The International Cricket Council (ICC) on Monday came to a conclusion on its investigation into the documentary program ‘Cricket’s Match Fixers’ broadcasted by Al Jazeera in May 2018. The ICC Anti-Corruption Code didn’t apply any charges against any of the five participants, who featured in the documentary and alleged that two international matches were fixed.
ICC released a statement, which reads “No charges will be bought under the ICC Anti-Corruption Code against any of the five Participants to the Code who featured in the programme due to insufficient credible and reliable evidence.”
The documentary was released three years ago and sensationalized the cricketing fraternity with severe allegations of match-fixing. The match under the scanner was Chennai Test between India and England in 2016 and Ranchi Test featuring India and Australia in 2017.

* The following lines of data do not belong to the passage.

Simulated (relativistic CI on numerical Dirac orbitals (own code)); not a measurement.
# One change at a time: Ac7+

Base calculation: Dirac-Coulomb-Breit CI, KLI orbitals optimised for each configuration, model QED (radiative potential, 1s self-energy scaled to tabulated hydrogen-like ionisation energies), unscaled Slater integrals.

The ICC Integrity Unit interviewed all five participants of the documentary and came to a decision to apply no charges as there was insufficient evidence.
Alex Marshall, ICC General Manager – Integrity said: “We welcome the reporting of alleged corrupt activity within cricket as there is no place for such conduct in our sport, but we also need to be satisfied there is sufficient evidence to sustain charges against Participants.
“In the case of the claims aired in this programme, there are fundamental weaknesses in each of the areas we have investigated that make the claims unlikely and lacking in credibility, a viewpoint that has been corroborated by four independent experts.”
He further went on to add “On the basis of the programme, the Participants to the Code who were filmed appear to have behaved in a questionable manner, however, we have been unable to assess the full context of the conversations that took place beyond what was seen on screen versus what the Participants claim actually happened. This combined with the absence of any other credible evidence means there are insufficient grounds to bring charges under the ICC Anti-Corruption Code.”
He said before concluding “Should any new substantial evidence come to light I will re-examine the case. But at present, I am comfortable with the conclusion of the investigation and the thoroughness with which it was undertaken.”